Before that day, the working motto for the Foundation was: “Live like Lutz. Love like Lutz. Lead like Lutz.”

After that, it became: “Live like Lutz. Love like Lutz. Learn from Lutz.”

The message had crystallized.

Mike had to give a fully three-dimensional view of his son.

He found his calling

There was so much in his 23 years to celebrate. Preceding Wednesday’s speech at Auburn was a short video showing Philip in action on the field and off — and he was as entertaining to behold in either venue.

He was the guy who showed up to a team Halloween party dressed up like Woody in “Toy Story.” He was the only player who could get away with calling coach Gus Malzahn “Big Guy.”

Oh, how CBS’ Verne Lundquist loved to call his name. You almost could see him smile every time he got to say “Lutzenkirchen!”

His senior season at Auburn was shortened by injury, and his NFL experience was condensed to one training camp in St. Louis.

“When he was injured, you saw how that affected him and affected the team, you could tell he was someone everybody looked up to,” said Jeremy Roberts, an associate AD for operations at Auburn.

Philip had found post-playing work with a financial firm in Montgomery, Ala. Shortly before he died, he lined up a volunteer coaching position at a high school there. He told his father he had found his calling: To coach football.

He was not just another example of what happens when reason is clouded by drink. He was a fun-loving, big-hearted young man, too. The last photo Philip sent his father was from the farm where he spent that weekend, posing face to face with a horse. “He looked like he was going to kiss it,” Mike joked.

“Essentially Philip lived a life that we wished all of our sons would live,” said Kim Hudson, who now is on the board of the Lutz 43 Foundation. “His values were second to none. He was one of the most wise people his age. But with the last 24 hours of his life, he made some bad choices that led to a tragedy.”

And in his last moments, there live other lessons, the ones that continue to bring home each of Mike Lutzenkirchen’s talks.

Take your pick: Don’t drink to such excess that all judgment is overwhelmed; have a plan for your nights out; use a seat belt; drive with some respect for the limits.

“There are a lot of things for me to be bitter and disappointed about,” Mike said. “But if you really want to know what I’m disappointed about, it’s that Phillip and his friends didn’t look out for each other that day.”

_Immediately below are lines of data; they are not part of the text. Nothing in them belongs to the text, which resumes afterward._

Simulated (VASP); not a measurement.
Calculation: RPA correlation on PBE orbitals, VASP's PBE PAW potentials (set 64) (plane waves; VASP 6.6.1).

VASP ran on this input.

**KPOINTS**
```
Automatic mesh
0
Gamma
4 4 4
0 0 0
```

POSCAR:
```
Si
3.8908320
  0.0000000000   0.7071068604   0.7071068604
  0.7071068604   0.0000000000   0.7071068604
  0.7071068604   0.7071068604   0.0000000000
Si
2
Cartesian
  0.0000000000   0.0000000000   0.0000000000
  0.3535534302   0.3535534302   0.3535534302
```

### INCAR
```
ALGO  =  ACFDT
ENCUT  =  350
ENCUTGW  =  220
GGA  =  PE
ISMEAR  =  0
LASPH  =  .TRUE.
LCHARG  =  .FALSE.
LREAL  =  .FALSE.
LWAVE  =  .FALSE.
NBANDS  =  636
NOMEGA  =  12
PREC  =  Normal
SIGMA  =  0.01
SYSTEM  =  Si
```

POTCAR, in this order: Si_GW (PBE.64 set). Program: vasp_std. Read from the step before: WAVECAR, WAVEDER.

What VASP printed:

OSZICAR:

So, he replays over and over the most beautiful and most heartbreaking of memories for strangers, choking up at some point at nearly every telling.

Why? How can you continue to cut this vein and bleed on command parents ask Mike all the time.

“It’s simple,” he said.

“Either you live in a hole or you climb out of it. I haven’t earned the right yet to sit next to my son one day and understand why at 23 this happened. So I’m fighting like hell for that right to sit with him.

“I’m selfish that way.”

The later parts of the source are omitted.